A table that satisfies one two-column index in the WHERE clause of a query will be chosen
as the driving table in front of a table that satisfies two single-column indexes.



If two tables have the same number of index columns satisfied, the table that is listed last in
the FROM clause will be the driving table. In the SQL below, the EMP table will be the
driving table because it is listed last in the FROM clause.






SELECT ....
FROM DEPT d, EMP e
WHERE e.emp_name

= 'GURRY'

AND d.dept_name

= 'FINANCE'

AND d.dept_no

= e.dept_no

1.2.1.7 What the RBO rules don't tell you #7
If a WHERE clause has a column that is the leading column on any index, the rule-based optimizer
will use that index. The exception is if a function is placed on the leading index column in the
WHERE clause. For example:

SELECT col1, ...
FROM emp
WHERE emp_name

= 'GURRY'

Index1 (emp_name, emp_class, emp_category)
Index2 (emp_class, emp_name, emp_category)
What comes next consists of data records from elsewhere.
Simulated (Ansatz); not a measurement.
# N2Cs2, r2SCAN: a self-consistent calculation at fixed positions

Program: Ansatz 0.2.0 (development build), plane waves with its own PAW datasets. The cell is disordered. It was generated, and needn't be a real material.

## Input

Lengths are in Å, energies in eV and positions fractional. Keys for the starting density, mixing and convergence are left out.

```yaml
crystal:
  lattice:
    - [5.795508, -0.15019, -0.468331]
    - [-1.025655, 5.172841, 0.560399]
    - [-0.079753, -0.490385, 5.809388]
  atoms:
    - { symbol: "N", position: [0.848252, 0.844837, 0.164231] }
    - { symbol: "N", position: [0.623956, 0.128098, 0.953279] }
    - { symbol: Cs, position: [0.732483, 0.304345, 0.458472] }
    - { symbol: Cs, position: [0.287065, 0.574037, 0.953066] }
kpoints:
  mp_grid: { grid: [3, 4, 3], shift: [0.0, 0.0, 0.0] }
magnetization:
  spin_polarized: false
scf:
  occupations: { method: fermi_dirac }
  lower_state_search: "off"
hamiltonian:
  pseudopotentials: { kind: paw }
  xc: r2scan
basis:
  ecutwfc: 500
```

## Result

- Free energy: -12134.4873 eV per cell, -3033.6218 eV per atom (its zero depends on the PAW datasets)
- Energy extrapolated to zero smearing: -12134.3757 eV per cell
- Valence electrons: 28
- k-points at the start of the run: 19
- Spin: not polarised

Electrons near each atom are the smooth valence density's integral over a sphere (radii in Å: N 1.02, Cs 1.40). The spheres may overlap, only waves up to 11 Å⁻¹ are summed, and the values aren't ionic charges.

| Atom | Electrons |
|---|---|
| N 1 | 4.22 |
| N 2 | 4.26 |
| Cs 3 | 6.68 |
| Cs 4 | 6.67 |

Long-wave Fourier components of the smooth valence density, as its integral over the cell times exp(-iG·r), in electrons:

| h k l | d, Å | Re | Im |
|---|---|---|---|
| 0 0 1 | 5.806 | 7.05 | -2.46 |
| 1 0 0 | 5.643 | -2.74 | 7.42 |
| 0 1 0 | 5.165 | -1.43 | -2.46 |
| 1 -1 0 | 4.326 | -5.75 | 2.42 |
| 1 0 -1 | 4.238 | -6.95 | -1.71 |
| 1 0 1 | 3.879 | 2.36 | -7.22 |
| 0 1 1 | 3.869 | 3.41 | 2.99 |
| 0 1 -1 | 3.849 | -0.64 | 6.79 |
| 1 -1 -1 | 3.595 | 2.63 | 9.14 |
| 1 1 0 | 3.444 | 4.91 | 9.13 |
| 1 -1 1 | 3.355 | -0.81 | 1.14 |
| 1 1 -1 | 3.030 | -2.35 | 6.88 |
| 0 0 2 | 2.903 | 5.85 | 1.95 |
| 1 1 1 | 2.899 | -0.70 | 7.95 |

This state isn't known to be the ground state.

Index1 will be used, because emp_name (used in the WHERE clause) is the leading column. Index2
will not be used, because emp_name is not the leading column.
The following example illustrates what happens when a function is applied to an indexed column:

SELECT col1, ...
FROM emp
WHERE LTRIM(emp_name) = 'GURRY'
In this case, because the LTRIM function has been applied to the column, no index will be used.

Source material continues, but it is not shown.